B. Gag orders on the press
To enjoin the press from publishing information disclosed in open court is the type of prior restraint condemned in Nebraska Press. See In re Charlotte Observer, 921 F.2d 47, 50 (4th Cir. 1990).
The Fourth Circuit has suggested that a gag order that interferes with legitimate newsgathering activities would violate the First Amendment. See In re Murphy-Brown, LLC, 907 F.3d 788, 800 (4th Cir. 2018).
There are no reported Idaho decisions on this issue, although an order prohibiting the press from publishing information which it lawfully obtained is likely to be held an unconstitutional prior restraint. See Neb. Press Ass’n v. Stuart, 427 U.S. 539, 558–59 (1976) (prior restraints are “presumptively unconstitutional”).
The press is free to publish that which transpires during a court case. Significantly, absent a state interest of the highest order, courts may not prevent or punish the publication of truthful information related to a matter of public concern, such as an ongoing case, that has been lawfully obtained. Even short-lived gag orders are reviewed cautiously out of concern that they may cause irreparable injury to First Amendment interests as long as they remain in effect. Indeed, gag orders on the press are “extremely difficult to justify” and would be upheld only in the most “exceptional cases.”Nebraska v. Press Ass’n v. Stuart, 427 U.S. 539, 591-92 (1976) (Brennan, J., concurring).
For example, in Commonwealth v. Genovese, 487 A.2d 364 (Pa. Super. 1985), the media challenged two gag orders issued by the trial judge in a murder trial. The first order prohibited the press from publishing the name of any juror and the second order prevented the media from contacting any potential juror. The trial judge stated the order was put in place to prevent jury harassment. On appeal, the Superior Court ruled that because evidence was lacking that the jury actually would be harassed, no equally effective alternatives to the order had been considered, and the voir dire was conducted publicly, the first gag order was an unconstitutional prior restraint. Id. at 368-69.The court struck down the second order on First Amendment grounds, holding that there was no evidence that such an order was necessary to protect the jurors or guarantee a fair trial. Id. at 369.

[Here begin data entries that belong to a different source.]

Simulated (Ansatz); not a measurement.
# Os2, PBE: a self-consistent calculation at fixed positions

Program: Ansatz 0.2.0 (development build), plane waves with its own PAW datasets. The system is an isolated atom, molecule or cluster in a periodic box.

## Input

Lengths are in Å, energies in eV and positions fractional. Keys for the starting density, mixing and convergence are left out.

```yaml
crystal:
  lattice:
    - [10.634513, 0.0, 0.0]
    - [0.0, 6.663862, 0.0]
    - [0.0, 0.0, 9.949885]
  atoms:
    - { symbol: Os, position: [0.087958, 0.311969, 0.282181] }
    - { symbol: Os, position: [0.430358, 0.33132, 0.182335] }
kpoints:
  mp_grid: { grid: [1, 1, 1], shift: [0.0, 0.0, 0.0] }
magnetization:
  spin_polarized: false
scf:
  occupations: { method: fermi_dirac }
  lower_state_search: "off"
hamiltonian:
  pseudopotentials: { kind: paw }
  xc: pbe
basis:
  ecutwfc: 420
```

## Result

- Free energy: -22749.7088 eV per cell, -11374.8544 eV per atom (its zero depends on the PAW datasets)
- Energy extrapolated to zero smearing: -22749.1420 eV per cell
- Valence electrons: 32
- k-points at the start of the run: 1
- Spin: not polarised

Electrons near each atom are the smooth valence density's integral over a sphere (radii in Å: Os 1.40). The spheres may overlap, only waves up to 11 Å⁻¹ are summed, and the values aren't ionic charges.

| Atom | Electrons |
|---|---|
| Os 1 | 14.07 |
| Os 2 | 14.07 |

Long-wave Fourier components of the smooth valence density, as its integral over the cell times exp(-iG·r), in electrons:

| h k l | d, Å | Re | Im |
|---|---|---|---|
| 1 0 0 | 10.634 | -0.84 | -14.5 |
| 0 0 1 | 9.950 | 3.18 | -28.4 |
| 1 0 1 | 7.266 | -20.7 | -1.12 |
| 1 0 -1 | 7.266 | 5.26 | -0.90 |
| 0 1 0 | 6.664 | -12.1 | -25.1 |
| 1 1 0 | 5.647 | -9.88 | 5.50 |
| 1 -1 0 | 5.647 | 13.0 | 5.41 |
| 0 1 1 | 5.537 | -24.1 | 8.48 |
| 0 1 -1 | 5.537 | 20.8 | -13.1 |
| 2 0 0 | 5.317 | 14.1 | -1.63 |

The U.S. Supreme Court repeatedly has made clear that the courts may rarely, if ever, prevent the press from reporting on court proceedings and documents. The Court ruled in Nebraska Press Ass’n. v. Stuart, 427 U.S. 539, 559 (1976) that “prior restraints on speech and publication are the most serious and the least tolerable infringement on First Amendment rights” and are presumed to be unconstitutional. Such a gag order is “one of the most extraordinary remedies known to our jurisprudence.” Id. at 562; see also State v. Schaefer, 157 Vt. 339, 354, n.1, 599 A.2d 337, 346 (Vt. 1991) (Allen, C.J., concurring). In rescinding the only prior restraint order in Vermont history, a Superior Court in Vermont v. Morgan, No. S3-79Rc (Vt. Super. Ct., Jan. 17, 1980), recognized that under Nebraska Press Association v. Stuart, a newspaper could not be forbidden to print information already in its possession except under the most extreme and compelling circumstances. The case arose in the context of a related criminal prosecution.